“I don’t want to be myself / Around anybody else,” Matthew Lee Cothran mutters mournfully as he strums his guitar. Behind him and keyboardist Delaney Mills, his bandmate in North Carolina duo Elvis Depressedly, a bank of washing machines looks on bleakly. They’re playing their lo-fi, depressive indie pop in the low-budget, depressive setting of a Laundromat, and the combination works.
Recorded in August 2016, the Elvis Depressedly video is the first in the Far Out series by boutique Chicago music company Audiotree—it was posted online in January 2017, as part of a cluster of five that launched the series. The setting is key to the Far Out videos: each one presents a touring or local musician performing in a location (usually somewhere in Chicago) that isn’t a music venue. A Ping-Pong club, for instance, or a barber shop. Or the Museum of Surgical Science.
Audiotree had been contemplating the series for some time, but the first video came about almost casually. The Laundromat, Bucktown Bubbles, is down the block from Audiotree’s studios. Tom Conway, chief cameraman and video editor on the series, simply walked in and asked the owner if his crew could shoot later that day.

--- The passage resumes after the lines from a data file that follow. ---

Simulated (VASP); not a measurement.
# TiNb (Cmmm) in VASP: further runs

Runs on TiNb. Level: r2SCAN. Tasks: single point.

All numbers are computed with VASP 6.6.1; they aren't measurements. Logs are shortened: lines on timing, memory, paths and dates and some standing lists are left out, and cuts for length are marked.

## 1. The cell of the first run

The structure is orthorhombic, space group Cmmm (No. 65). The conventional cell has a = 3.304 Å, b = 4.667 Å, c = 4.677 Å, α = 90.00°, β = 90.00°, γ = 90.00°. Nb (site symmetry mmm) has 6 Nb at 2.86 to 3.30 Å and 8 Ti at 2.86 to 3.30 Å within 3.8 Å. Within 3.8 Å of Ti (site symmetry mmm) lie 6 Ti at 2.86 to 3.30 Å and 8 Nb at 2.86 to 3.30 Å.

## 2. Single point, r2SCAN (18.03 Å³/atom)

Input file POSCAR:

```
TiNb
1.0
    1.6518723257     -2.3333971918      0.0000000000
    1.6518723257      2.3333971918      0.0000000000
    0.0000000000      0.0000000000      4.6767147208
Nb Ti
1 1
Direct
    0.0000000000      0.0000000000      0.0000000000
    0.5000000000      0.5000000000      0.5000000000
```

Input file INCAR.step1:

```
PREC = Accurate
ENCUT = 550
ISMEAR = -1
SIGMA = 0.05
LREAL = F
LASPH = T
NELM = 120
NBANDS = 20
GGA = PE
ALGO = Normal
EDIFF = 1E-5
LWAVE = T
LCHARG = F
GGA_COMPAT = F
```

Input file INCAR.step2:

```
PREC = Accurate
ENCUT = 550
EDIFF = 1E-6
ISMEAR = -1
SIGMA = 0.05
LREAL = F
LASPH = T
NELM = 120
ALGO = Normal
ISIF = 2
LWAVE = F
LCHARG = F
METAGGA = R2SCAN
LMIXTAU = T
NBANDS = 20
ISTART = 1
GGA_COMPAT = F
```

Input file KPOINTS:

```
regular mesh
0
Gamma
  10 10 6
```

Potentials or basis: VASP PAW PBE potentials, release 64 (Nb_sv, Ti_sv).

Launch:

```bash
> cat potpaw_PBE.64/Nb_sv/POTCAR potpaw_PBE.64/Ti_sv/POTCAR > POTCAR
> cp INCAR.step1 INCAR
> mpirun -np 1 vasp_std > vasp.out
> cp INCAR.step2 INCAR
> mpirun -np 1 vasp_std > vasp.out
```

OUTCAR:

“At first he was a little . . . curious,” Conway says, laughing. But the owner agreed to let them give it a try, provided it’d take no more than two hours. So Conway and director-producer Shan Khan picked up Elvis Depressedly from their gig, set up the cameras, and shot an unassuming but charming video. “Laundry’s done,” Mills quips as the song ends and the camera pans up to the fluorescent lights on the ceiling. Then Cothran “takes a call” at the pay phone, pretending to agree to provide the score for the next Toy Story film.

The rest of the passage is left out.